Terrorist attacks that have concentrated on Turkey's largest city, Istanbul, spread to the capital as Kurdish separatists declared "war" on tourism. Twin bombs exploded under a parked car in Ankara's embassy district, injuring a passerby. The blast followed a week of violence in Istanbul that killed 22 people, apparently in response to the impending trial of Kurdish rebel leader Abdullah Ocalan. A Kurdistan Workers Party (PKK) statement said, "It is essential that no tourist comes to Turkey." The PKK has targeted tourism before in its fight for autonomy, but without doing much damage to the $7 billion-a-year industry.
A widely known Catholic human-rights lawyer and mother of three children died in a car-bomb explosion in Lurgan, Northern Ireland. Rosemary Nelson had represented other Catholics in numerous high-profile cases - notably residents of nearby Portadown who've long opposed marches through their neighborhood by the Protestant Orange Order. No threats against her life had been reported, and there were no immediate claims of responsibility for the attack.

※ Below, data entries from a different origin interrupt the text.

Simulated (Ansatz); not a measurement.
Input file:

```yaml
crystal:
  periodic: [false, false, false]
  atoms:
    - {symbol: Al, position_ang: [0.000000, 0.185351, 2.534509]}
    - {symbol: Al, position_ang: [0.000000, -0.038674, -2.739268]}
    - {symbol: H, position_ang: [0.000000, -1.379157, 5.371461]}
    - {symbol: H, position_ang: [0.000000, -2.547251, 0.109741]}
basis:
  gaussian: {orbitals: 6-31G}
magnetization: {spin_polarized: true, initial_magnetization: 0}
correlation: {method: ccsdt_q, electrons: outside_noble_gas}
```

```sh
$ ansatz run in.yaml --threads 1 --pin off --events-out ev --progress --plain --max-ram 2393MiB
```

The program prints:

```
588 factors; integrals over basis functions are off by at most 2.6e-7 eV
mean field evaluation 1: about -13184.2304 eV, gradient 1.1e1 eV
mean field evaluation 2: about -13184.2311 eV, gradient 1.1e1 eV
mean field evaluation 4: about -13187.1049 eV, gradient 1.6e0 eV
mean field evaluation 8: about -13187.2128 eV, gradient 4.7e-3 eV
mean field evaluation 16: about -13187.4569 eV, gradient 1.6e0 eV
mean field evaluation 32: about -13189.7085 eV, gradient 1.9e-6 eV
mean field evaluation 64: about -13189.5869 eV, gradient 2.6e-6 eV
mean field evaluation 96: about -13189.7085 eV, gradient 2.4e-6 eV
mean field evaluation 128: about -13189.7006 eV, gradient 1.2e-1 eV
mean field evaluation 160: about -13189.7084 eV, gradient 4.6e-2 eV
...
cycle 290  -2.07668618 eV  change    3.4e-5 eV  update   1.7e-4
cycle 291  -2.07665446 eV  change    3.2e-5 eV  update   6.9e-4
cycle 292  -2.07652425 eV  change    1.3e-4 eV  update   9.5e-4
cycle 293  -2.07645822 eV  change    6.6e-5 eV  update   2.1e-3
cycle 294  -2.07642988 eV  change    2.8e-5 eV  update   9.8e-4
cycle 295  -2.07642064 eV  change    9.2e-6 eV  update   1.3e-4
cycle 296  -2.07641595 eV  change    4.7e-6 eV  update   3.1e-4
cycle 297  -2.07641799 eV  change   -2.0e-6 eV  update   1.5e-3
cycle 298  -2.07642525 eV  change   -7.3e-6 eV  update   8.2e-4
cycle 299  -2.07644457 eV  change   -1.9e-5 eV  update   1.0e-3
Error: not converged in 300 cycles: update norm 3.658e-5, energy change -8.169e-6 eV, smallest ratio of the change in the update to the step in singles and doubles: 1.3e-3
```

Armed police stood guard as banks across Ecuador braced for an expected crush of depositors wanting to withdraw their savings. The banks had been closed for 10 days as President Jamil Mahuad declared a two-month state of emergency to try to come to grips with the country's worst financial crisis in 50 years. But while the banks were allowed to open again, Mahuad ordered roughly half of their combined $8.6 billion deposits frozen for up to a year.
A possible trade war hung in the balance as the lower house of Parliament in Canada prepared for a final vote to impose new fines on US publishers. The measure was expected to pass. It aims to keep out "split run" magazines featuring low-cost ads targeted at Canadian readers and would replace an earlier tax that was found to violate World Trade Organization rules. Canadian publishers say they lose advertising and revenue to the split-run magazines. Negotiators for both countries plan to meet again Friday on the issue, but the US is accused of "bully tactics" in threatening retaliatory sanctions against Canada's steel, plastics, textile, and other industries.